Hey, checking if anyone has had an issue with downloading Excel (xlsx) files. The site I usually download from just added authentication, which means I can’t use the Excel Reader node anymore. Now I’m trying to figure out how to download the file using my credentials. My latest attempt is using the HTTP(S) Connector node to pass in my credentials and the site URL, then using the Transfer Files node to move the file from the site to a local directory.
This seems to work fine, however, the file gets corrupted in transit. I can see that the file size is much smaller than it should be (below is a comparison to what a good file should look like).
Below is what I see when I try to open the downloaded file.
Hi @elohbeck , I don’t have a proper sample to test this unfortunately… This is weird though, since the Transfer Files node seems to have worked properly.
have you had any success with it? If not can you tell us what kind of a site is it? If you open downloaded file of 41 KB do you see part of your data or empty file?

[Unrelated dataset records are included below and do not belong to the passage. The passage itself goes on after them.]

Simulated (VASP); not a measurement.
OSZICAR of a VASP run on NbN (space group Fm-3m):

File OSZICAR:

Still the same result. The site was recently changed to HTTPS and now requires a login step (email only) to download the file. I can’t seem to open the file with Excel, however, when I open with TextPad I can see the content is actually HTML rather than the real data.
Hi @elohbeck , this means that you were not able to download the Excel file, but rather got a response from the website in HTML format. You can see what the response is by renaming the file as an HTML file (MY_FILE_ACTUAL.html) and open the file from a browser. This should tell you what the issue was.
Hi @bruno29a , I converted it to HTML and opened the file from a browser. It took me to the login page. It seems like the HTTP(S) Connector node didn’t pass the authentication settings properly. Is there another way to go about this?
Hi @elohbeck , I am not sure how the authentication works with the http connector node, and I don’t have a set up to test this. In addition, based on your screenshot, it looks like the login of that page is done in 2 steps - password field does not seem to be available at the first step.
For the http connector node to pass username and password properly to the site, it has to be mapping them (username and password) to the correct username variable and password variable of the site’s html form, so I am not sure how this works.
I think the Selenium nodes might work better in this case.
I have never used the Selenium nodes myself, but I have used Selenium before, and based on the Selenium nodes description, it is doing what Selenium does which is essentially automating a web browser.
Please have a look at it, you may be able to automate the logging in and download of the file.
beside the Selenium suggestion from @bruno29a - you can also most likely emutate the login with a Post Request e.g. check what is send by your browser (network monitor in firefox/chrome) and then just send the same
However this depends on how the page is setup.